This is a one-day project completed as part of the Bayes Impact hackathon.
Housing inequality is present in cities across the United States, rendering low income families unable to obtain affordable housing. Lack of fair housing opportunities is just one of the problems communities face: many people also lack access to transportation and services within the community. Both communities and residents suffer when specific populations cannot utilize all the resources communities have to offer. National and local data sets have been created by initiatives that are addressing the gaps between residents in communities.
Help cities enhance their use of data and evidence to uncover new ways to revitalize neighborhoods and improve the lives of residents. Leverage federal and local open data to identify disparities in access to resource, services, and housing that communities need to thrive. Interactive informative tools that show current trends, or tools to illustrate federal and local spending or regulatory changes, have the potential to reinvent the way communities come together and grow.
Original Brief for The Project
This project aims at characterizing the livability of San Francisco neighborhoods, and does so in 2 ways:
- By providing meaningful metrics for each neighborhood, related to crime, transportation, access to restaurants, together with tools to visuzalize them
- It investigates the relation between those features and the satisfaction of neighborhood residents.
Visualizing features of neighborhoods using chloropleths.
Eploring the relationship between the features and the general level of satisfaction of inhabitants.
The satisfaction of inhabitants is inferred from surveys and the features are inferred from census data, notably from datasf.org.
The neighborhood features include:
- a crime index, calculated from the crime density of the area.
- access to schools, both public and private.
- access to restauration services, i.e. number of close restaurants and their respective ratings.
- transportation costs, affordability, poverty, ethnicity indices taken directly from census data.
The project was developed with the Python and JavaScript programming languages. The deliverable is an interactive document provided in the form of a Jupyter notebook with advanced interactive visualizations based on leafletjs, bqplot, d3.js.
- Incorporating historical feature and response data will allow building a neighborhood specific model that may better predict the impact of changing a feature of that neighborhood on its well-being.
- Building a GUI using
bqplot
to allow the features to be adjusted visually and which displays the predicted change in well-being for the neighborhood. - Incorporating Yelp reviews to gauge neighborhood well-being.

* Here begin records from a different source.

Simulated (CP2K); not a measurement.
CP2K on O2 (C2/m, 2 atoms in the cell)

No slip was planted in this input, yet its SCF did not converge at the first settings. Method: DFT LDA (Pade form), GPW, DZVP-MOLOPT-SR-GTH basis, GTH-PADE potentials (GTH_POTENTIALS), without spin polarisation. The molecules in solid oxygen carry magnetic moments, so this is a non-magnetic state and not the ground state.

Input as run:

To be able to run the project the following software is required:
-
Python Scientific Stack
- numpy
- pandas
>= 0.17.1
- matplotlib
>= 1.5.1
-
Jupyter notebook and Interactive Widget Libraries
- Jupyter Notebook
>= 4.2
- ipywidgets
>= 5.0.0
- ipyleaflet
>= 0.2.0b5
- bqplot
>= 0.6.1
- Jupyter Notebook
-
GIS library
- geopy
>=1.10
- geopy
sf_zipcodes.geojson:
A GeoJSON file that contains San Francisco zip code level topographical data. Each feature contains an attitude id
which is the zip code associated with the Polygon
.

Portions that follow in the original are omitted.